Weak Certificates

I’ve got an odd little problem at work. I’ve got a Ricoh copier in the Traverse City office that I apparently now can no longer manage remotely due to an error in SSL. The error that Firefox throws is ssl_error_weak_server_cert_key and in Google Chrome it’s ERR_SSL_WEAK_SERVER_EPHEMERAL_DH_KEY. In both situations I understand what the issue is, that the SSL layer is weak because the Diffie-Hellman key is not big enough.

I’ve run into this issue before, mostly with self-signed certs and the browsers have usually allowed me to click on an exception and get on with my day. Except for Firefox and Chrome now, that is no longer the case. The browsers just refuse to display the webpage. I understand the logic behind it, everyone wants a more secure web, but sometimes what we are really after isn’t privacy or security, but rather just getting our work done.

I still need to connect to this copier and manage it, and frankly my dear, I don’t really care that much that the transactions be secure. In a way, this security is irrelevant. The traffic on our WAN is flowing over a Meraki VPN site-to-site link, so it’s already secure. This is security on top of security, and it’s in the way.

So I thought about using the awful Internet Explorer for this and I chafe at even considering using one more wretched bit of Microsoft technology – there has to be a better solution. So when you run into little bits like this the best way forward is to pursue my favorite solution, heterogenous computing! There’s more than one way to get what you are after. So if Firefox and Chrome won’t work, and Internet Explorer is unthinkable, how about Opera?

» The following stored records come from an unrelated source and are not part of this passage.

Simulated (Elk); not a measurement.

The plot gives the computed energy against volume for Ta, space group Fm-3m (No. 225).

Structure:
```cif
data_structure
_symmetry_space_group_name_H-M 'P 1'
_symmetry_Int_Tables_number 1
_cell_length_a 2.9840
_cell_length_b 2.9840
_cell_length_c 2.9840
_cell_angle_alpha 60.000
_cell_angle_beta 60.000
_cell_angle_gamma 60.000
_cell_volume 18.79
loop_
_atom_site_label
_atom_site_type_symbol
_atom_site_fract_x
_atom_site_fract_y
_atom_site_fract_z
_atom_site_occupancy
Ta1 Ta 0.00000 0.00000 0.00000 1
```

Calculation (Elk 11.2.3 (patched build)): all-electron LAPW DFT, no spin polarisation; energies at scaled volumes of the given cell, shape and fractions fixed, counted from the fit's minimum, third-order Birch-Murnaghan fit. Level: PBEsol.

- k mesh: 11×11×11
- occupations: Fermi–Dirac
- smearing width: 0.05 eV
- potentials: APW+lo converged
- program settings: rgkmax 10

So I downloaded Opera and installed it. Then browsed to my copier in Traverse City. Opera told me about the error, but it also provided me with an exception button and then once I clicked that, the error was bypassed and my copiers remote management screen appeared.

So now I’ll add Opera to all the other browsers I have on my computers. The answer is competition. I wonder sometimes if there isn’t a special browser out there for IT type people like me. They’ll render anything, ignore any “privacy or security” type errors, all so people like me can get our jobs done. For now, Opera seems to lead the pack, at least for this. Thank you Opera!